Pressure on to work out and meet a ship’s EEXI

By 2023 up to 80% of the world’s ocean-going vessels will have had to be assessed on their CO2 emissions and transport work, and decisions made whether to retrofit new technologies to improve their fuel efficiency.

These new requirements come under the IMO’s so- called energy efficiency existing ship index (EEXI) which while based on existing requirements for newbuilding’s (the energy efficiency design index or EEDI) will likely cause extra work for superintendents and fleet managers as vessels head to dockings and certificate renewals.

The EEXI, along with proposals to improve the already mandatory SEEMP (Ship Energy Efficiency Management Plan) and create a Carbon Intensity Indicator (or CII), are the three proposals from the IMO in its drive to find short term measures that can help reduce the CO2 emissions of international shipping.

Ships that must comply with the EEXI have to do so by the time  it goes into its first survey and certification renewal after 2023, but the preparatory work is far from simple, especially for vessels that were constructed without an EEDI technical file to base work on.

Like the EEDI, the EEXI is a design formula dividing a calculation of a vessel’s engine power (or CO2 emissions) with the transport work (the tonne-mile for cargo factor).

Like the EEDI, but not the EEDI

The EEDI was developed with a set of ship type and size specific reference targets that had to be met depending on year of build. So when a ship is designed and built, a formula is used to find its EEDI value (as designed) which is then proven (during sea trials). The proven EEDI has to be lower than a given value for that vessel type, size, and year of build.

The IMO has not agreed the EEXI targets yet, although with the formula already in existence, class societies have begun courting owners to begin the process of evaluation, wisely perhaps given the number of vessels needing to have compliant paperwork.

The EEXI, as said, is similar to the EEDI, so for vessels with the EEDI technical work done, the workload is likely to be easier.

The EEDI regulations came into force in 2013, so all ships designed and built after that date will have an EEDI technical file onboard. These files, said Fabian Kock, head of DNV GL’s environmental certification section, during a recent webinar, can be used by the owner to be compliant with paperwork requirements. But this does not mean that the vessel does not need some additional work done to have an acquired EEXI below its given reference line.

If it loooks good, surely it must do some good?
The problem of choice

According to DNV GL the choices that a vessel owner may have will be somewhat limited given how the EEXI formula works. The single most likely option by owners will be to reduce a vessel’s power. According to consultancy/class society, engine power limitations can give an EEXI reduction of up to 37%, while energy saving technologies give significantly less. A pair of rotor wind assist systems on a medium-large  tanker would give an EEXI reduction of less than 4% and underwater hull additions such as fins, ducts etc would also give under 4% EEXI reduction (EEXI reductions do not directly correlate to fuel savings or emissions reductions).

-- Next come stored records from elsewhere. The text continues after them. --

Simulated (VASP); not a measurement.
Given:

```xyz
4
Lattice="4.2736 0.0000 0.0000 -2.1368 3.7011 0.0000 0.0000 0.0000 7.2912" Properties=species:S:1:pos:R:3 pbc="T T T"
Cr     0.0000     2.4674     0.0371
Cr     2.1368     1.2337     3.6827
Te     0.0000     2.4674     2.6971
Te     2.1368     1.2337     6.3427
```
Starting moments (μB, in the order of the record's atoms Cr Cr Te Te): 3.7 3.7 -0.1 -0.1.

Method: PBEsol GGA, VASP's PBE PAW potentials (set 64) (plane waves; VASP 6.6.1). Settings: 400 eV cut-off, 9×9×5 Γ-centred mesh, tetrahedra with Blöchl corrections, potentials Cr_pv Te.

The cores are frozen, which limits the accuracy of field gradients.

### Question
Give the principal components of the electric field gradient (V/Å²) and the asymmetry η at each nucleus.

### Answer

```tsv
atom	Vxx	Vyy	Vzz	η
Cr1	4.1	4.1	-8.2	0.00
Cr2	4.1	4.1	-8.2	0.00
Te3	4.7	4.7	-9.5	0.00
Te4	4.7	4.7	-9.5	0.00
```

Another point raised by some lobby groups is the decision for these short-term measures to focus only on CO2 emissions. They remain concerned over the potential for methane slip from increasingly popular dual fuel or gas engines on ships that are powered by liquid natural gas. Methane slip is the unburned methane from some engines that goes straight into the atmosphere. Methane is a much more powerful greenhouse gas than CO2. According to some calculations though, an engine converted from marine diesel to run off LNG will give a 25% improvement of the EEXI, which may be a winning factor, albeit costly, to keep a vessel compliant and in service.

The IMO’s next Marine Environment Protection Committee is in June 2021when amongst its heavy workload it will try and finalise the guidelines for the EEXI as well as the details of the CII. There are also the difficult discussions about the log term measures for decarbonisation of the industry, and what some now see as the inevitability of  a market-based measure.